This is a copy of an email sent to the Apache Group to improve the security of their web server. There have been no reply from them so far. Please go over this document and if you find this idea useful we might be able to get the folks at the Apache Group to pay attention.

Date: 1/16/2005 23:44:20 -0500
From: "" <>
Subject: suggestion for improvement
First of all I would like to congratulate all the persons collaborating with the Apache Group for making such a reliable and great product.

I am a software developer and webmaster of a site still under development which hopefully will be a good linux resource for everything Linux related and more, and specially for how-to's with an step by step approach where pro's an beginners alike will be delighted.

The scenario I am thinking is a private PHP application, not available to the general public, but which must be available nevertheless over the internet to company users or other users that must have access to such web enable application [this scenario is not very uncommon by the way in business settings].
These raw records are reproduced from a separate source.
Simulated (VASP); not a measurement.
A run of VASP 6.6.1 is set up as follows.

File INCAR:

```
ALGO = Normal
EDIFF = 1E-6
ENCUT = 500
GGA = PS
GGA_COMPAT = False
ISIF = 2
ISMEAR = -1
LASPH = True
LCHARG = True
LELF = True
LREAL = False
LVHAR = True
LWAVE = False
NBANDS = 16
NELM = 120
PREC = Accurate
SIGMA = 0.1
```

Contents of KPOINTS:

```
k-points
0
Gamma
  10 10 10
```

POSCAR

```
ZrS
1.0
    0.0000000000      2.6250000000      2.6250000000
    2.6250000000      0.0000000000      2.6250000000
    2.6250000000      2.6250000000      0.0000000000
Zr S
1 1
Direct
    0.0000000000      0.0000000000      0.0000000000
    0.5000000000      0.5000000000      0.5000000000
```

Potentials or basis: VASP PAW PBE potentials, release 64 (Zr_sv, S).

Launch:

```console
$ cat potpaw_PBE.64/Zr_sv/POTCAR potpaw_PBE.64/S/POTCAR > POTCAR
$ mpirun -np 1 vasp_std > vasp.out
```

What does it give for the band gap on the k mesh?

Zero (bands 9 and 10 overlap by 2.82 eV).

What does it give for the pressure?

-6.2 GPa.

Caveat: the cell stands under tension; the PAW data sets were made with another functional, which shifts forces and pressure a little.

As far as I know, by default a web server answers all requests with either a valid page or some kind of error.

What I am proposing here is a web server which replies ONLY when user knows in advance which web page they need and in which 'secret' [more on this later] folder it is located.

Let's pretend we have the following file structure on the web server.

a) /var/www

b) /var/www/xy179239Pya3Aik/index.php

Here /xy179239Pya3Aik/ is the 'secret' folder name.

Apache is serving pages from root folder a). However for the application to be secure there will NEVER be any page available on the root folder.
When user browses to b) xy179239Pya3Aik/index.php the index page will be returned.

If a cracker or any other non-authorized user hits the root server NO documents will be server by default. There will be no listings of the root folder [or maybe any other folder] under any circumstance, in other words, the 'secret' folder will be invisible unless you know how to get there. Also, there will be no error codes for bad requests like 404 error codes, etc.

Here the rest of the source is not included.